DAY 25
Dear envy,
you have accompanied me my whole life and made me feel bad.
How often have I found refuge with you when I have seen someone more beautiful, thinner, happier and loved.
Today I understand that envy doesn’t help me at all, that it doesn’t make my life any better.
And I’m sure that every person I’ve envied has their own burdens to bear in life and struggles with things that I can’t even begin to imagine.
I still remember this couple that I met when I lived in Türkiye.
Her name was Sevgi, the Turkish word for love, and his name was Barış, the Turkish word for peace. What a perfect combination, love and peace.
And there was real harmony between these two, how lovingly they treated each other. I was really envious of that at the time.
But now I remember that the woman once told me that her parents didn’t approve of this relationship. They had already chosen another husband for her, but she defied her father and ran away from her family with him. So, the two of them made it on their own, without money and without the help of their families, because his family wasn’t thrilled with her either.
And when I look back, there were one or two women I envied for their looks, but even they were insecure in many areas of their lives and struggled with their own demons.
To overcome this, it is time for me to cut that bond.

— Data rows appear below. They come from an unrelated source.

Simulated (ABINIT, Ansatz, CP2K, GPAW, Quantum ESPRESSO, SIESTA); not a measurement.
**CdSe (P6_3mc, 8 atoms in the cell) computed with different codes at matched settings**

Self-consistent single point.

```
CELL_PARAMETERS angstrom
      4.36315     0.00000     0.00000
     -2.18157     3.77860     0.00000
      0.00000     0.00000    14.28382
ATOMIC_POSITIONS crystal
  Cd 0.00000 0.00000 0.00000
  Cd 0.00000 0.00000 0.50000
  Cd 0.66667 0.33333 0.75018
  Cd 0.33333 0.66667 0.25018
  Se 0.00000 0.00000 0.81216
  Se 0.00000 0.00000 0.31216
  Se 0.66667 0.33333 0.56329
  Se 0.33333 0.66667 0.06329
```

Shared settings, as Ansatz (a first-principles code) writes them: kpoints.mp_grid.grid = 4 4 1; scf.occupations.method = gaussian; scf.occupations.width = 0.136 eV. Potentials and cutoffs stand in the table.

So, I call you my guides and all the light beings around me to help me erase the thoughts from my past, that every person has a better life than me.
I am going to take the big golden scissors now and cut the lines to deny.
All that is left now is the unconditional love for myself and the knowledge, that all that I have in my life, is the way it’s supposed to be.
Thank you, my guides and all the light beings, around me, for the help to erase these bad feelings.
Thank you, Papa, for this opportunity, I love you.